I am asked from time to time whether imprisonment terms for special probation (split sentences) may be run consecutively. I think they probably may.
For example, suppose a prior conviction level III defendant is convicted of two Class 1 misdemeanor offenses. If the court imposes a 120-day suspended sentence for each conviction, the maximum permissible split sentence for each is 30 days—one-fourth the imposed sentence. G.S. 15A-1351(a). May the court run those 30-day splits consecutively, so the defendant serves 60 days in jail?
I am inclined to say yes. G.S. 15A-1351(a) allows split sentences to be served noncontinuously. To impose “consecutive” splits, I think the judge is merely ordering that the second term of imprisonment begins after the first one ends. The only limitation on the judge’s authority to delay the start of the second term of imprisonment is that no split sentence confinement is allowed beyond two years of conviction, G.S. 15A-1351(a), but that limitation is likely to come into play only for felonies with lengthy suspended sentences that allow for very long splits.
A possible argument against consecutive splits is that the requirement in G.S. 15A-1346(a) that probation periods run concurrently with one another also extends to any confinement ordered as a condition of each probation period. It’s not clear to me, though, that the concurrency of overlapping probation periods has anything to do with the particular conditions of supervision ordered in each case. Concurrent supervision periods are often subject to different conditions at different times (for example, one might have curfew while another includes a requirement for treatment), and the propriety of each condition is determined on a judgment by judgment basis. Nothing in G.S. 15A-1351(a) requires the length or logistics of a split sentence to be evaluated based on a defendant’s cumulative suspended sentence. For that reason, I think the authority to impose “consecutive splits” is the same regardless of whether a defendant’s suspended sentences are set to run concurrently or consecutively in the event of revocation, or even when the defendant’s only convictions are Class 3 misdemeanors, for which consecutive active sentences would not be permitted at all. G.S. 15A-1340.22(a).

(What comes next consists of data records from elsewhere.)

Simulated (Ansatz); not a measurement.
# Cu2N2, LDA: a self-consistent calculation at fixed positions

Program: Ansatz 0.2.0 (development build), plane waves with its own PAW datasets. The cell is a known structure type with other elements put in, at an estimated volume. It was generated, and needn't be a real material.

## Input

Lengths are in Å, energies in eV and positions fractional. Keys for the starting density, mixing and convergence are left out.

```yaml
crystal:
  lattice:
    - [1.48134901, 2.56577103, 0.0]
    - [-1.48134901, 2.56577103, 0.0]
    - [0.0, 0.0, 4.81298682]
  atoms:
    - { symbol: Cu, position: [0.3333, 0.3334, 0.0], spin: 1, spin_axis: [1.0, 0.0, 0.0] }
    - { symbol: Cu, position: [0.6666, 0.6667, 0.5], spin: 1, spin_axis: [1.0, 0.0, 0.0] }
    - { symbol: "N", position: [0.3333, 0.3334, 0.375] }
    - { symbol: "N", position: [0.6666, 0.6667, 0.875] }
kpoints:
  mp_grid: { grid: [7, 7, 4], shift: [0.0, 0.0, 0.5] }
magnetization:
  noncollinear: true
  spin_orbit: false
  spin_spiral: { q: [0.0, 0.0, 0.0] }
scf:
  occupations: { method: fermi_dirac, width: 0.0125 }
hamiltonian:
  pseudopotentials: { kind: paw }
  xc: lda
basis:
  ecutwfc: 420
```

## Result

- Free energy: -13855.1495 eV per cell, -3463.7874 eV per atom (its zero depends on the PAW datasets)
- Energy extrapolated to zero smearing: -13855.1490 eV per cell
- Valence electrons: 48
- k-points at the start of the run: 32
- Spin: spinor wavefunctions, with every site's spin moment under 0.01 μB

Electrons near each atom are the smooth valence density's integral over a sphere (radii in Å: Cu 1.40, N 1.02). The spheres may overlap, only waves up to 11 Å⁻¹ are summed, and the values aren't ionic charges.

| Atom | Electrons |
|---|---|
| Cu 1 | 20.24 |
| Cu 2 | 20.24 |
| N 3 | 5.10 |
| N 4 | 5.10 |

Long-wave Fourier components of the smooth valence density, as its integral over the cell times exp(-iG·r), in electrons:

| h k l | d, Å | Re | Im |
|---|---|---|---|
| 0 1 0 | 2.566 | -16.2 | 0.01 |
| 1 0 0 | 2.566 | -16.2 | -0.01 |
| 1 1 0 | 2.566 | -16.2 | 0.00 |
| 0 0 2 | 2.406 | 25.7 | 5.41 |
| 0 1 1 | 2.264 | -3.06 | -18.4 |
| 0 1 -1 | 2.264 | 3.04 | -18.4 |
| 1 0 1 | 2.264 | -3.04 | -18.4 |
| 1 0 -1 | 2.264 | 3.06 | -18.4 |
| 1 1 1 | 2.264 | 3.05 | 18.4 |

A related question is whether a split sentence may be run consecutively to a period of confinement in response to violation (CRV) or a “quick dip” in the jail. Though CRVs must run concurrently with other CRVs, G.S. 15A-1344(d2), and dips must run concurrently with other dips, G.S. 15A-1343(a1)(3), there is no statutory requirement that either of those forms of confinement run concurrently with a split sentence.